Lance R. Pomerantz
Attorney at Law

Land     Title     Law
    


“Constructive Notice”  The  Newsletter


Excerpted from the Nov. 13, 2014 mailing of "Constructive Notice":


IRS Liens & the Unrecorded Mortgage


In 2004, the IRS assessed unpaid tax deficiencies against the Debtor, creating a lien on the property. On January 4, 2005, Debtor executed and delivered a deed of trust (DOT) covering the property to Bank. Six days later, on January 10, 2005, the IRS filed notice of a federal tax lien against Debtor. On February 11, 2005, Bank recorded the DOT.


Debtor later went into Chapter 11. The district court granted Bank priority, ruling (1) a Maryland statute perfected Bank’s security interest by “relating back” to the delivery date of the DOT; and (2) under the common law doctrine of equitable conversion, Bank obtained a protected equitable security interest, regardless of recordation, when Debtor executed the DOT.

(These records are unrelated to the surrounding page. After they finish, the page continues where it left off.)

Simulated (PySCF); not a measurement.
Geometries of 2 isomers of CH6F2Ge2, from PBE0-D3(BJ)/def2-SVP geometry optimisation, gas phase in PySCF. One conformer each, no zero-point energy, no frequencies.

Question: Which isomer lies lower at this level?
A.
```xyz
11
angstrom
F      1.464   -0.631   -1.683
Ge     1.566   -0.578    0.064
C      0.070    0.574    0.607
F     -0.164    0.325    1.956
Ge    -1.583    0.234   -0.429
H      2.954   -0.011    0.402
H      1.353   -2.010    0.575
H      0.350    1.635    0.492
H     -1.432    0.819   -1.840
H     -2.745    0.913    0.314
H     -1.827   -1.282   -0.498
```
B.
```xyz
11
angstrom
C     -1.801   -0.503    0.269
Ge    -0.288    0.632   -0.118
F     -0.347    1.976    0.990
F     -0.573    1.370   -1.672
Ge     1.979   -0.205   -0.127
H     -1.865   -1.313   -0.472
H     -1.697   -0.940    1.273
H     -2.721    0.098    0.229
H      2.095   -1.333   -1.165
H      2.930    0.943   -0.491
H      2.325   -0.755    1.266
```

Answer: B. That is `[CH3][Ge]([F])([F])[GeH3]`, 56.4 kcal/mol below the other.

A divided Fourth Circuit panel found the relation-back provision had not been triggered, yet upheld the lower court’s equitable conversion rationale. Susquehanna Bank v. U. S. (In re Restivo Auto Body, Inc.), #13-2249, (U.S.C.A., 4th Cir., October 31, 2014). Under the Internal Revenue Code, “an IRS tax lien is entitled only to the protection due under state law to ‘a subsequent judgment lien arising out of an unsecured obligation.’” In Maryland, judgment liens are subject to a prior, albeit undisclosed, equity such as a DOT.


Comment:

The dissenting view poses the greatest concern to lenders and title insurers. The dissent points out the lien arose upon assessment of the tax deficiencies and continued to burden the property at the time the DOT was given (which is correct). But that judge failed to address IRC §6323(a), which explicitly makes the pre-existing federal tax lien invalid against a secured lender until the notice of lien is filed in the land records. The dissent also contends the Bank was not a “purchaser” until the DOT was recorded, but IRC §§6323(h)(1) and 6323(h)(6) provide a secured lender need not be a “purchaser” to benefit from the notice provision.